San Francisco 49ers Choose To 'Stand With And Celebrate' Transgender Fans Days After Nashville Shooting | Armando Salguero
The San Francisco 49ers want to make sure everyone understands they celebrate and support their transgender fans every single day of the year.
That's the reason they tweeted that full-throated support to their 2.4 million Twitter followers on Friday.
49ers Can Affirm Fans, But This Week?
And the 49ers have every right and should love every one of their fans. And they should definitely make that known if they wish.
But right now?
This week?
On Monday a transgender person entered a Nashville, Tenn., Christian grade school and shot to death three children and three adults. And in a back-and-forth of the narrative after the attack, Nashville police chief John Drake said the preliminary investigation indicated the shooting was a targeted act against Christians before the department clarified, saying it is still investigating whether the victims were targeted.
Look, I get that March 31 is Transgender Day Of Visibility, according to a presidential proclamation. So the 49ers felt an obvious need to pander to that audience.
But Good Friday last year fell on April 15 and the team didn't mention it. And on the third day, the team didn't wish anyone a happy Easter or Resurrection Sunday.
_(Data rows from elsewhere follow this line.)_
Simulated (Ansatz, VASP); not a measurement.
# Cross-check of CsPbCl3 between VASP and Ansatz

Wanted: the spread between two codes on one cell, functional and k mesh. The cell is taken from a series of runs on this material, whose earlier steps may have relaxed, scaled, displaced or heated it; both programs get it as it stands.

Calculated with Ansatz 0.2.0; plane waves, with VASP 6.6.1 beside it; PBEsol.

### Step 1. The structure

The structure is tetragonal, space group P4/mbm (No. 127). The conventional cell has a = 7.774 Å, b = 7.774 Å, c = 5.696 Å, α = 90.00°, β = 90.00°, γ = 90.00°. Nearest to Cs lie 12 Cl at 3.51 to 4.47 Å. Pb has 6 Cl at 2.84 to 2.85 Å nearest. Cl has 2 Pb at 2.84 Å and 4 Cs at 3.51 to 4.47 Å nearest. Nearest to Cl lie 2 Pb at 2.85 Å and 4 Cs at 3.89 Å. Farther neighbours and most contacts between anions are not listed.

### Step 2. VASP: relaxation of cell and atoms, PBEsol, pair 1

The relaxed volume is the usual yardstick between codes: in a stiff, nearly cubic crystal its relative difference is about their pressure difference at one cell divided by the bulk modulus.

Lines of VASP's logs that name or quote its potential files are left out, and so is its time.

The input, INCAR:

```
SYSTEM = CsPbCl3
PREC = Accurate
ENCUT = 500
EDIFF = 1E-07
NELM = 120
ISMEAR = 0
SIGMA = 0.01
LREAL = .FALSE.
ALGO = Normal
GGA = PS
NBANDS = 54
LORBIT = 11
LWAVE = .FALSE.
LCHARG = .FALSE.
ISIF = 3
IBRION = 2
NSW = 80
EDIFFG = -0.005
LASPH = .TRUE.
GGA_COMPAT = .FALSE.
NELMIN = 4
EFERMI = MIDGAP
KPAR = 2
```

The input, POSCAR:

See the difference in approach?
The feelings about the six Christian victims, three of them 9-year-olds, being cut down by the depraved, wicked shooter are still raw. That includes some NFL players who understand how evil this act was.
Nashville Shooting Had One Set Of Victims
The facts of this heinous act, by the way, sets one community as the victim: The Christians.
The 49ers seem to miss that point.
By announcing they "celebrate" their transgender fans "every day" in the immediate aftermath of the shooting, the 49ers join the folks who are portraying the transgender community as victims.
That characterization has leaked into a mischaracterization of who did what to whom in Nashville, which has been a common thread among some people, including the people at the White House.
White House press secretary Karine Jean-Pierre said Thursday that the "trans community" in America is "under attack."
The almost unsurprising thing is the White House didn't mention that it was actually the Christians who were under attack.
49ers, Like Others, Getting It Wrong
The legacy media, no friend of Christianity, then engaged in a cover-up and rewriting of facts.
CBS, for example, banned the connection of the transgender shooting by the transgender shooter to the entire crime by banning the use of the word tansgender in its coverage of the story.
And NBC didn't write a story saying it's Christians who are in fear for their lives but rather transgender people are afraid. This even after countless church shootings in recent years.
The 49ers, unwittingly or otherwise, join the silent chorus that won't recognize the Christians as the victims. They haven't said they "stand with" their Christian fans since the shooting. They haven't mentioned the shooting at all.
The brutal timing of the 49ers' tweet was met with an expected social media backlash. People who see the lack of awareness by the team's social arm basically torched the Niners in their mentions.
That backlash, predictably, was met by a counter-attack by the transgenderphiles.
Some of the people who affirm the transgender movement attacked the responses against the team by blaming "Christian white men" for most of the mass shootings in the country, although there are no actual FBI statistics that claim Christians are doing these acts.
So, yes, more victim bashing.
Because the victims were Christians, so it's apparently acceptable.